Piling Canada

Toronto’s Massey Hall Legacy

What's the future; What's the foundation

What’s the future; What’s the foundation

This article originally appeared in Foundation Drilling magazine, the official publication of ADSC: the International Association of Foundation Drilling. It is reprinted with permission.

Is Toronto in the midst of a cultural renaissance? As Canada’s largest urban centre at just over 6 million people, the population has grown since 1834, overtaking Chicago to become North America’s fourth most populous city.  Toronto’s longstanding institutions are undergoing massive overhauls to meet the demands of a quickly changing metropolitan area.

Built in 1894, Toronto’s Massey Hall has been the location for famous performances by artists like Bob Dylan, Lenny Kravitz, Billy Joel and Dizzy Guilespie. The venerable venue is undergoing its first major upgrade in more than a century; a seven-year, $135-million renovation at 178 Victoria Street will revitalize and improve patron amenities and offer much-needed additional backstage, administration and production space. The new six-story addition will also better the back-of-house space for performers, crew and support staff. The project is even more forward-thinking: new space will be dedicated to educating and developing future talent and artists. These upgrades will enable Massey Hall to carry its legacy into the future and keep the space captivating and distinct for years to come.

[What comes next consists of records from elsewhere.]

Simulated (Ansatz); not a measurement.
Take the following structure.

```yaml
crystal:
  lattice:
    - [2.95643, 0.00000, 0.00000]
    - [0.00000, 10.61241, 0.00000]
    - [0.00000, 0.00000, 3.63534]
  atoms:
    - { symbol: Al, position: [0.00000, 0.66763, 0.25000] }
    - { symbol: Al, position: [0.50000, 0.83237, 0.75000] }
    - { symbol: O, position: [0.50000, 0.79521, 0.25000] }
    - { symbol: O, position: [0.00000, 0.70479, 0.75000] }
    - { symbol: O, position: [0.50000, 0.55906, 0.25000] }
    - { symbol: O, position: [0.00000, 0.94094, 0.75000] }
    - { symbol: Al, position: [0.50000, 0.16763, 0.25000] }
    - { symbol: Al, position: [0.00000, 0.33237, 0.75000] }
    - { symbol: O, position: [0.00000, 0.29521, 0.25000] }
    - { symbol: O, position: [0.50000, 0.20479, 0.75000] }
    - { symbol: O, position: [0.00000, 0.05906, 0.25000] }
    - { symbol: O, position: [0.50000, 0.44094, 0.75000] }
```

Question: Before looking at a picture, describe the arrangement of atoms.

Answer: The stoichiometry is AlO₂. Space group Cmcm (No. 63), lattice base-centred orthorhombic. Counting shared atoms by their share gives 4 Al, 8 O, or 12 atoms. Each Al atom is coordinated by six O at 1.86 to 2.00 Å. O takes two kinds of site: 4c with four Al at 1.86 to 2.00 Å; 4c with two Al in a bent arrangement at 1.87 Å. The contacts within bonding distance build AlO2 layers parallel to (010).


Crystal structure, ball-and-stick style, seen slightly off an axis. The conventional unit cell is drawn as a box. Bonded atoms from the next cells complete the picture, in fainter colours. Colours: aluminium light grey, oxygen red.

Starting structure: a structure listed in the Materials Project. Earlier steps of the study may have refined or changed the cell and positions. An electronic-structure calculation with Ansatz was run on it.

Preserving Toronto’s heritage buildings while incorporating the city’s new developments

A brand new, 60-story luxury condominium, aptly named Massey Tower, will be constructed just to the southwest of Massey Hall. The tower will incorporate the remarkable historic features of the Canadian Imperial Bank of Commerce (CIBC) building, built circa 1905. At 197 Yonge Street, Massey Tower will preserve the breathtaking mosaics and structural columns of the old CIBC building to serve as the front façade and lobby of the new skyscraper’s main entrance onto Yonge Street.

The Massey Hall and Tower projects are actually two separate entities, with no physical connection between the two structures. Each project has different owners and investors; however, the unique challenges created by the tight quarters of the site in busy downtown Toronto required both to be constructed simultaneously. Furthermore, the owners of the Massey Tower project donated a strip of land to Massey Hall as a necessity in order to enable both the Massey Hall Revitalization and the new Massey Tower construction to take place. Neither project would have been possible without the other.

Neighboring the property to the north is the former Bank of Toronto building (built circa 1905) and to the south is Heintzman Hall, which was occupied by the famous piano company, “Heintzman & Company,” from 1912 to 1971. Additionally, to the southeast of the property is the Elgin & Winter Garden Theatre (EWG) which was built in 1913 and is a landmark of its own in the Toronto theatre community.

The close proximity of existing foundations and walls of these heritage buildings (each over 100 years old) – and the need to protect them – were a complicating factor for the foundation and shoring work of both projects. The new structures required foundations to be installed deeper than and very close to the footings of the adjacent heritage buildings. Due to the sensitivity of these old footings, the shoring and caisson drilling had to be completed from several different benched elevations using different equipment and techniques to suit the needs of each phase of the foundation work.

The project’s shoring and caisson foundation works were undertaken and executed under a carefully planned construction sequence by Deep Foundations Contractors Inc. (deep). deep overcame unique challenges and provided solid foundation solutions for both projects to rise as successors in the Massey Hall legacy.

The foundation works

To effectively excavate for both projects, a single shoring system connecting the two properties had to be designed. deep’s work for the projects included a secant wall shoring system, braced with soil and rock anchors, for four levels of underground facilities for Massey Tower and two levels for Massey Hall. The excavation for Massey Tower was founded in sound bedrock. The Massey Hall excavation, on the other hand, did not extend as deep, so caissons and structural piles were required to support the new structure’s loads. Massey Hall’s foundation design consisted of a combination of 28 structural shoring piles and 29 caissons, which were used to help carry the loads for the new structure to bedrock.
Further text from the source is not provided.